Join me in wishing the crew fair winds and safe sailing aboard their vessel Algolake launched 35 years ago yesterday. I mentioned my Facebook link with Algolake here more than a month ago. Boatnerd has more than a dozen fotos and all the specs here. As of this posting, the vessel is in the middle of Lake Superior, having departed Thunder Bay, ON laden with coal, Detroit-bound.
Their Facebook page results from the efforts of 1st Mate Brian McAlpine, 2nd Mate Frank Julian, and C/E Stefan Danielski. Their stated goal is as follows: “to present life on board the Great Lakes cargo ship seen from crew perspective, without embellishment and glorification.” In the past month, their FB site has included portraits of the nearly two dozen crew aboard the vessel, nicely done, I might add.
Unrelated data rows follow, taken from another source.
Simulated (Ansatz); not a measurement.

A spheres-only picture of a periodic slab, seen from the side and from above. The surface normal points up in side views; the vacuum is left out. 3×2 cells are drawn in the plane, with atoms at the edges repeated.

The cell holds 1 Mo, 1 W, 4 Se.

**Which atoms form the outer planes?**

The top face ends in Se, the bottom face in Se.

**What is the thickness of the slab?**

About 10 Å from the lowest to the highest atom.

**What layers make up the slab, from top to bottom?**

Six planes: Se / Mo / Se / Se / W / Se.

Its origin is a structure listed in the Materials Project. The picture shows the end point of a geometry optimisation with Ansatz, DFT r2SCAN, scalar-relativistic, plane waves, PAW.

MV Algolake has a self-unloading system, which has evolved from a prototype nearly 100 years ago, allowing discharge of up to 6000 MT/hour. Crew size is 22, including three cargo-handling “tunnelmen.” I’d love to hear more about the duties of a tunnelman.
Average load size is 27,000 to 28,000 MT. Loa is 760.’ Typical cargoes are coal for power plants, metallurgical coal for steel plants, grain, iron ore, sand, gypsum rock, aggregates, potash, slag, AND especially important this time of year . . road salt.
Here she discharges road salt in Duluth. Two of the Algoma Central fleet may operate through the winter–assisted by icebreakers if necessary– delivering salt from Goderich, ON, to Chicago, Milwaukee, Cleveland, Buffalo . . . ports not involving locks.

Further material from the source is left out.